Earlier this month, Crown Prince Abdullah, deputy premier and commander of the National Guard, reminded Saudis that the Kingdom was the poorest nation in terms of water resources. He also noted that the Kingdom’s dependence on desalinated seawater and unreplenishable groundwater piped across deserts and mountains makes it one of the world’s most expensive water systems, yet the Kingdom’s average water consumption is among the world’s highest.
Saudi Arabia, though in terms of size the 12th largest country in the world, also has many areas of low population density. When water shortages in the Kingdom are discussed, these factors become important. Although all Arab countries face acute water shortages, the member countries of the Gulf Cooperation Council have addressed the problem through expanding seawater desalination facilities.

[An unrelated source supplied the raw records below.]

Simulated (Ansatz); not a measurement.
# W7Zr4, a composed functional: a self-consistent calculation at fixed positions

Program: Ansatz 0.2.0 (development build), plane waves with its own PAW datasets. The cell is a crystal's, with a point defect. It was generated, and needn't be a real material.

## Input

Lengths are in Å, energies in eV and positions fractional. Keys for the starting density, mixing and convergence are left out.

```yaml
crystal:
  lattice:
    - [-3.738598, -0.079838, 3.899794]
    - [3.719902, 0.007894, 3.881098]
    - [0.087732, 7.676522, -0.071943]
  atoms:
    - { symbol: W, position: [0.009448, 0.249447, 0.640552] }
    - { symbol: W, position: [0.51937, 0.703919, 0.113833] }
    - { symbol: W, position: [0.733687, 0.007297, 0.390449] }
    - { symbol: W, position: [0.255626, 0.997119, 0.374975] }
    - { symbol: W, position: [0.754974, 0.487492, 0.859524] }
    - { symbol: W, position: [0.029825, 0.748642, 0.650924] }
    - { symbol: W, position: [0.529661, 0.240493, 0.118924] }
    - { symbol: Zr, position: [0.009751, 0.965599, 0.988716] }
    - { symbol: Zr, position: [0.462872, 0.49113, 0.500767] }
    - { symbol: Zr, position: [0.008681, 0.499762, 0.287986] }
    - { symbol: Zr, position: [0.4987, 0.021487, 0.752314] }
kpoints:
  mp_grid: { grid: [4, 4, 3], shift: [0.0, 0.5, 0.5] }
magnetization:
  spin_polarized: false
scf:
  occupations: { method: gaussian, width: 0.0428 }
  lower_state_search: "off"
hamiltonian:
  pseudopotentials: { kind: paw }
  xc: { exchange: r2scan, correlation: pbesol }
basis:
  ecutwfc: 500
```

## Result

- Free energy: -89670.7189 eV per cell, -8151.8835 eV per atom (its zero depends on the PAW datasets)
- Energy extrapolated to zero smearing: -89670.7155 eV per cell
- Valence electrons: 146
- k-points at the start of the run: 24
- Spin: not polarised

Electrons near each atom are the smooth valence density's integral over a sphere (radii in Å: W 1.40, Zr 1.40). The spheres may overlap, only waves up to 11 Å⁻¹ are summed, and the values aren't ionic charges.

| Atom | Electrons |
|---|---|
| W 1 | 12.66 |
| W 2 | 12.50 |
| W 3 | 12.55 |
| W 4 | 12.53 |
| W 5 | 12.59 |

More than half of the region’s desalination plants are in Saudi Arabia. The Jubail Desalination Plant on the Arabian Gulf coast is one of the largest in the world. The government has never been discouraged by the cost in constructing such huge plants. Forty billion Saudi riyals, more than half of the total outlay of the Saudi Five-Year Plan of 1980-85, was allocated for desalination projects, as water has no substitute unlike energy sources and other essential commodities.
Despite the self-sufficiency that Saudi Arabia achieved through costly desalination schemes, Saudis need to understand the gravity of the situation — particularly how it impedes economic development. The Nile and Euphrates rivers are the major natural water sources in the Arab world. Both rivers have their origins in non-Arab countries, which means that those countries and allies who control both the sources and courses of the rivers can, at their choosing, jeopardize the very existence of the Arab world in the absence of a regional riparian accord.
The Turkish dam projects on Euphrates are capable of controlling most of the water flowing to Syria and Iraq. Ethiopia with Israeli collaboration could exert the same control over the Nile and the Arab countries served by that river. Upriver dams and projects decrease the water levels at Arab dams downriver. Electric power generation at dams on the Al-Aali and Euphrates has already been affected. The water supply of the Arab world has become a critical issue as a result of the population growth, industrial development and the expansion of agricultural lands combined with the lack of sound water management policies.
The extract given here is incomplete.